No, I am not going back to Church, or any other dogma.
I realised , that I had never been : as a child I went to church , cause it was just another playground for me to meet my friends, as a teenager it was to meet my fellows from the Youth Club we had in my village in Luxemburg. (some Sunday mornings were with a little hangover, some had seen their beds just for 3 hours 😜,) I loved religion class in school for the old priest was such a gifted story teller ( fox and the wolf stories, I was as a child hanging on its lips literally, and he gave as a coin for ice-cream in summer). NOTHING really religious. ( now gonna take the tight underwear of religion off , and let you read with more space 😂)
Why this title.?
Pretty good question.👑
I will never go in another sacred union but with MYSELF.
This is something that I knew for a while.
But only lately was I able to perceive WHAT it really means to me.
Being HUMAN on this planet "Playground" ( remember its about Playing😜) was more like having to drag a defaulted system behind me: unlovable, tolerable cause knows to behave well, unworthy weak, imperfect.

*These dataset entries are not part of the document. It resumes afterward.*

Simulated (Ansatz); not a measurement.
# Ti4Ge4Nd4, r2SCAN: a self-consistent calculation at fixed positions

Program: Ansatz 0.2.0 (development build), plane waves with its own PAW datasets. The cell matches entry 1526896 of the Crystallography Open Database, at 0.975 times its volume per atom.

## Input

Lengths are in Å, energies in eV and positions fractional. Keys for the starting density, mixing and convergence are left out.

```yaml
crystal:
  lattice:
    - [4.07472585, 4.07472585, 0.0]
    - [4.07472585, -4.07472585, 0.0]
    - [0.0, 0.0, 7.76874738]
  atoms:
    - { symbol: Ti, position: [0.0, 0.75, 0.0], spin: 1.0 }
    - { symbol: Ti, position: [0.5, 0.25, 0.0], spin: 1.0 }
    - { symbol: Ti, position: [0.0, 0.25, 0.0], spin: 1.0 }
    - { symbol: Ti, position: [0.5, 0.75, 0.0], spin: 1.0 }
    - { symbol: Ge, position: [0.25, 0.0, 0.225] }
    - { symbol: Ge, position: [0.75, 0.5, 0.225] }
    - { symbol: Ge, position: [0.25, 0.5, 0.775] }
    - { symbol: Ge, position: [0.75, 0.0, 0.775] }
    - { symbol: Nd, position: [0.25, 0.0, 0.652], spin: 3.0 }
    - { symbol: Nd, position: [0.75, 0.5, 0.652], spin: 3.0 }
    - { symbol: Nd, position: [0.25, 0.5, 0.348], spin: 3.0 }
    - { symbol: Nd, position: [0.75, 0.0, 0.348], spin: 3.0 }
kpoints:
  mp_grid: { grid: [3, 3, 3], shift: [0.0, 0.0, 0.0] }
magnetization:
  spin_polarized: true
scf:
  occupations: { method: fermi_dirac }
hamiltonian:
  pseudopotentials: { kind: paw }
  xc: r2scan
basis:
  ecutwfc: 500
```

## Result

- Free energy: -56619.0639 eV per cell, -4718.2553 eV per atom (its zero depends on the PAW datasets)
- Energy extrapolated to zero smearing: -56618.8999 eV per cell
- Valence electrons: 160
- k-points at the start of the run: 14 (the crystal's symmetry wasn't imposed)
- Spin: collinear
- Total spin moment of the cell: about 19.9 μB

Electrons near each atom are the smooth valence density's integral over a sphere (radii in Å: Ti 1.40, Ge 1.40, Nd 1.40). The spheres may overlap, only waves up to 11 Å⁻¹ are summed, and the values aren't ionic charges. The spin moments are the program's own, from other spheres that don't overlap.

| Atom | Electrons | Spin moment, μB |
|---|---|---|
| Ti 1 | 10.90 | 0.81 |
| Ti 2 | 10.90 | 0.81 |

The point where it becomes "itchy " is, when I am the creator in my life, as I am and each of us, then there is not only the human , there is the Master and the Self/ Soul.
Using the Term "Master " was for me till now : good to interject in spiritual discussions , but I never did consider myself as such.
Recently only it hit me : I WAS BUT AN EXTRA IN MY LIFE ( Creator of my life!!) instead of Art Director and Main Character /Superstar.
In the easy life I have chosen, being in this Lifetime I have chosen to come as an Pioneer of NEW ENERGY (YESSS!! IAM)
how do I want the energies serving me when in this Trinity Team ( MASTER HUMAN SOUL) each does its own or is not really fully accepted and cheered as a Masterpiece Of Perfection.
Iam getting a bit high with the words floating out here. So breath and..
Would I want marry me : YES !!
I am washed through with compassion and excitement simultaneously .
All that it needs is a shift in consciousness, a truly honest look within.
Allowing myself the grieve and some tears with letting go.
I realised lately that the sadness , tears , honest yes , but came more for letting go these old identities , AND the aspect , stories behind, not really about a person.
The wisdom of the Master ME allowed me a new look on the stories in my life, we had some great "movie sessions" together .
Still integration work 🙃 👑 takes place while each moment iam breathing life into my New Life, to let it take form. Each breath is announcing to the potentials and the energies "IAM HERE" , ready to receive.
I will never go back in the OLD HUMAN WAYS , I gonna stay here on this planet .
The New Human knows now it can choose how I want feel in the experience, I will never be trapped in something, as I have felt in my old life ( prisoner in my job, my body my family ).
I feel waves of love , honor for Myself .🌺
Breathing , allowing and choosing ( like when you get new furniture in your new house, and You tell the workers if you want the sofa more to the right or left side. ) is all that it takes , and then to play and experience.